New Orleans, the Louisiana city rebuilding after Hurricane Katrina collapsed its levees, extended maturities of about $15.5 million in debt to March 2013 through a loan from JPMorgan Chase & Co. (JPM) to avoid additional budget cuts.
JPMorgan was the only company willing to finance privately, said Lisa Daniel, a managing director at Public Financial Management in Memphis, the city’s adviser. It offered a 5.95 percent rate, the lowest among five banks New Orleans talked with, she said. The previous interest was 5 percent. The refinancing will add about $924,000 in debt-service costs over two years, she said.
“What they’re doing is irresponsible,” said John Kennedy, Louisiana’s Republican treasurer and chair of the State Bond Commission. “All the city is doing is pushing the payment of debt into the future, instead of dealing with it today. It’s a very dangerous precedent.”
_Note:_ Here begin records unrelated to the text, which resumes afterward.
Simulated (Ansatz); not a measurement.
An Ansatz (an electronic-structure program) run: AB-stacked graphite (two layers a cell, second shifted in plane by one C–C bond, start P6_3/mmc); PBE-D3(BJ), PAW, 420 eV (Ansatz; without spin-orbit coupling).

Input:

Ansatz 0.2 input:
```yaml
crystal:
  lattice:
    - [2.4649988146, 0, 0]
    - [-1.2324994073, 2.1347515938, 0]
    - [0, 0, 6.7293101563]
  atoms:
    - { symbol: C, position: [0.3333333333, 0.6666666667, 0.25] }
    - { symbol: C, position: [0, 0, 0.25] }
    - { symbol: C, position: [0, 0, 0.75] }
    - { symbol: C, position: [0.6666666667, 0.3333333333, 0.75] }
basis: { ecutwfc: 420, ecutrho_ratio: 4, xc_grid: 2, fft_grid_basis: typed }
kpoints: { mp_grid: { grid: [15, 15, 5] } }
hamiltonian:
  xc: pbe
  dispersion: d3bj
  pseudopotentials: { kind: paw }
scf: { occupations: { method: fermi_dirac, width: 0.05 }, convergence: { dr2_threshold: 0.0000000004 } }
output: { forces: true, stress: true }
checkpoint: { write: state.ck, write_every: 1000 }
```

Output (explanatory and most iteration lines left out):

The move delays payments on the 1998 bonds for 15 months. About $7.5 million of debt service would have come due on Dec. 1 without the refinancing. All six members of the Democrat- dominated City Council voted in favor of the plan on Nov. 17, and it passed the bond commission 9-3, said Kennedy, who voted against it.
‘House in Order’
New Orleans Mayor Mitch Landrieu, a Democrat, inherited a $100 million budget deficit when he took office in May 2010, said Andy Kopplin, the city’s chief administrative officer. The city has cut spending from $528 million in 2009 to $488 million this year, he said.
“We’ve done all the things that you can do to get your fiscal house in order, but we have this lingering $25 million deficit,” Kopplin said. “A modest restructuring of that debt can be easily managed.”
Tom Kelly, a spokesman at JPMorgan’s commercial bank, declined to comment.
Private placements allow issuers to bypass a public sale and registration with the U.S. Securities and Exchange Commission. The debt doesn’t get rated, which may attract municipalities with lower credit grades.
The approval came two weeks after Moody’s Investors Service put $699 million of New Orleans debt on review for possible downgrade, citing audited fiscal 2010 results that fell “significantly below expectation.” The company rates the city’s general-obligation debt A3, the fourth-lowest investment grade.
Similarly rated one-year notes yield 1.09 percent, five basis points below the 2011 average, according to data compiled by Bloomberg. A basis point is 0.01 percentage point.
New Orleans has a history of relying on so-called “one- shot” revenue sources, or non-recurring income such as funding from the Federal Emergency Management Agency, said Robyn Rosenblatt, a senior analyst at Moody’s who covers the city.
With a payment deadline of Dec. 1, the city waited until the last minute and didn’t consider other options, Kennedy said. Revenue anticipation notes, which are short-term securities, might have saved taxpayers’ money, he said.
The decision to refinance through a private placement “was mostly a timing issue” because the city could not obtain a rating on the debt and draft an official statement fast enough, said PFM’s Daniel.
Revenue-anticipation notes “clearly would have been less efficient,” she said. “It would have incurred a whole lot of debt-service burden and would be viewed negatively by the rating agencies.”
Hurricane Katrina, the most expensive natural disaster in U.S. history, killed at least 1,330 people in Louisiana and Mississippi in 2005. About 85 percent of New Orleans flooded after levees collapsed. The storm surge extended as far as 10 miles inland, displacing almost 200,000 residents, a congressional report in February 2006 found.
The population of New Orleans declined by more than 140,000 residents, or 29 percent, from 2000 to 2010, Census Bureau data show. It is still the most populous city in Louisiana, with about 344,000 residents.